Remember the old E.F. Hutton commercials? They usually featured a collection of well-heeled folks standing around at a cocktail party or gathered ‘round a campfire chatting away until someone in the scene said, “Well my broker is E.F. Hutton and he says…” Once those words were uttered, all conversation ceased and everyone leaned in to listen. I kind of have the same effect on people. I might just be the new E.F. Hutton.
Last evening I decided to stop by Sweet Pea Cafe for dinner. Studly Doright was out of town and I had an appointment that ran late. Sweet Pea was on my way home and I knew there’d be a friendly face or two to say “hi” to before I went home to the cat.
The place was hopping. As I entered the cafe to place my order there was a group of college-age women ahead of me. They were so lively. So spirited. So indecisive when it came to ordering. One of the young ladies noticed me and said, “Why don’t you go ahead?”
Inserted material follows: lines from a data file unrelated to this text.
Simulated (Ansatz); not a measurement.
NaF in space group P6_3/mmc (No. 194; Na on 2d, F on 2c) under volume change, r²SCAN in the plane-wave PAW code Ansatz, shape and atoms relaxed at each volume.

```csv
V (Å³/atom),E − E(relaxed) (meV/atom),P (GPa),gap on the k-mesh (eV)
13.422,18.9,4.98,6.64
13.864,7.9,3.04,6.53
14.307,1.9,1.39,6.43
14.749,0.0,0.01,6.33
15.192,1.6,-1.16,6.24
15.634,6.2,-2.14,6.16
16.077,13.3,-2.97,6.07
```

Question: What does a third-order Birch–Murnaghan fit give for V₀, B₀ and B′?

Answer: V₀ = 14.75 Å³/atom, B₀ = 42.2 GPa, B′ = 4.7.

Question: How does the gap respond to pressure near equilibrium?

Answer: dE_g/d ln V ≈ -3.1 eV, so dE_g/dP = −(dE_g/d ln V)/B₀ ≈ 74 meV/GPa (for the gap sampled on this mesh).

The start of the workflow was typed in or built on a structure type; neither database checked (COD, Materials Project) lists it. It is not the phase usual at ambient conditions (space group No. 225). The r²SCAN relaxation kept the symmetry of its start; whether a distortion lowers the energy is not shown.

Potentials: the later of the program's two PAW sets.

I knew exactly what I wanted and apparently I spoke loudly enough that everyone in the place, and on into the next county, knew my order, as well. Literally everyone stopped talking when I ordered. I’d have quipped something about being in an E.F. Hutton commercial, but literally no one in the crowd would have gotten the reference.
I have this uncanny ability to become a human megaphone at times. Studly Doright always knows just what to say to tone me down when my volume gets turned up: “Shh!” I sure could’ve used him last night.